Pursuant to section 19(b)(1) of the Securities Exchange Act of 1934 (“Act”) [1] and Rule 19b-4 thereunder,[2] notice is hereby given that on December 20, 2000, the National Association of Securities Dealers, Inc. (“NASD”), through its subsidiary, NASD Regulation, Inc. (“NASD Regulation”) filed with the Securities and Exchange Commission (“Commission” or “SEC”) the proposed rule change as described in Items I, II, and III below, which Items have been prepared by NASD Regulation. The Commission is publishing this notice to solicit comments on the proposed rule change from interested persons.

I. Self-Regulatory Organization's Statement of the Terms of Substance of the Proposed Rule Change

NASD Regulation proposes to amend three rules: NASD Rule 1022(b) (Limited Principal-Financial and Operations (“FINOP”)), NASD Rule 1022(c) (Limited Principal-Introducing Broker/Dealer Financial and Operations (“Introducing FINOP”)), and NASD Rule 9610 (Procedures for Exemptions). The proposed amendments to NASD Rules 1022(b) and 1022(c) would (1) clarify the applicability of NASD Rules 1022(b) and 1022(c) to members by making citations in these rules consistent with Exchange Rule 14c3-1 (the “Net Capital Rule”) [3] ; (2) eliminate the ability of a member that is subject to the Net Capital Rule to request an exemption from the requirement under NASD Rule 1022(b) to have a FINOP; and (3) exclude from the requirements of NASD Rules 1022(b) and 1022(c) those firms are exempt from or otherwise not subject to the Net Capital Rule. The proposed amendments to NASD Rule 9610(a) would eliminate NASD Rule 1022 from the list of rules from which a member may seek exemptive relief. The proposed amendments to NASD Rule 9610(a) also would make a technical change to clarify that the Rule 9600 Series merely sets forth procedures for seeking exemptive relief, and that the type of relief that may be requested, and the authority to grant such relief, is found in the rules listed in NASD Rule 9610(a).
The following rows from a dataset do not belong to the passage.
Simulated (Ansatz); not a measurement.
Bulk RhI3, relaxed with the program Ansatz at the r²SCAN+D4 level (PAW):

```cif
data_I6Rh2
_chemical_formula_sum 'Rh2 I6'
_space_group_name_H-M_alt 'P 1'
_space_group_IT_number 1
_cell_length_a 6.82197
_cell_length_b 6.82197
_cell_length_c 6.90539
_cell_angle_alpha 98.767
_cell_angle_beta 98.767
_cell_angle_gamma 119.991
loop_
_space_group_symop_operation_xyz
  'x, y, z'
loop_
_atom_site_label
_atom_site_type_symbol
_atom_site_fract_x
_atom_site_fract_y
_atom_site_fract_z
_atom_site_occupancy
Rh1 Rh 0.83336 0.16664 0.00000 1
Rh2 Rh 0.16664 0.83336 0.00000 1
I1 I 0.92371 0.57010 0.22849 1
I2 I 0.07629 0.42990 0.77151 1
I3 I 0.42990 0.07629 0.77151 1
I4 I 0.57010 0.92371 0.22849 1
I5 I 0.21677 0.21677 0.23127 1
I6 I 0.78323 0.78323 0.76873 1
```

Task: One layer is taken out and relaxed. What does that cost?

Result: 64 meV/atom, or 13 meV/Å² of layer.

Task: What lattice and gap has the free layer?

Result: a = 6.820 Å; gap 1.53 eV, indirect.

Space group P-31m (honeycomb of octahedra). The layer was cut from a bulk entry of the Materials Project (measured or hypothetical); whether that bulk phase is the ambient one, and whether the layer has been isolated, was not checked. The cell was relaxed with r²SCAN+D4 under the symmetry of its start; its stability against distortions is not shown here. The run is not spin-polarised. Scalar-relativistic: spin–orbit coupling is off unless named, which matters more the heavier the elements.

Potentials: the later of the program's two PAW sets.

Below is the text of the proposed rule change. Proposed new language is in italics; proposed deletions are in [brackets].

* * * * *

1020. Registration of Principals

* * * * *

1022. Categories of Principal Registration

(a) No change

(b) Limited Principal-Financial and Operations

(1) Every member of the Association, [unless exempted by subparagraph (4),] that is operating pursuant to the provisions of SEC Rule 15c3-1 (a)(1)(ii), (a)(2)(i) or (a)(8), shall designate as Limited Principal-Financial and Operations those persons associated with it, at least one of whom shall be its chief financial officer, who performs the duties described in subparagraph [(b)](2) hereof. Each person associated with a member who performs such duties shall be required to register as a Limited Principal-Financial and Operations with the Association and shall pass an appropriate Qualification Examination before such registration may become effective.

(2) and (3) No change.

[(4) Pursuant to the Rule 9600 Series, the Association may exempt a member or an applicant for membership in the Association from the requirement to have a Limited Principal-Financial and Operations if:]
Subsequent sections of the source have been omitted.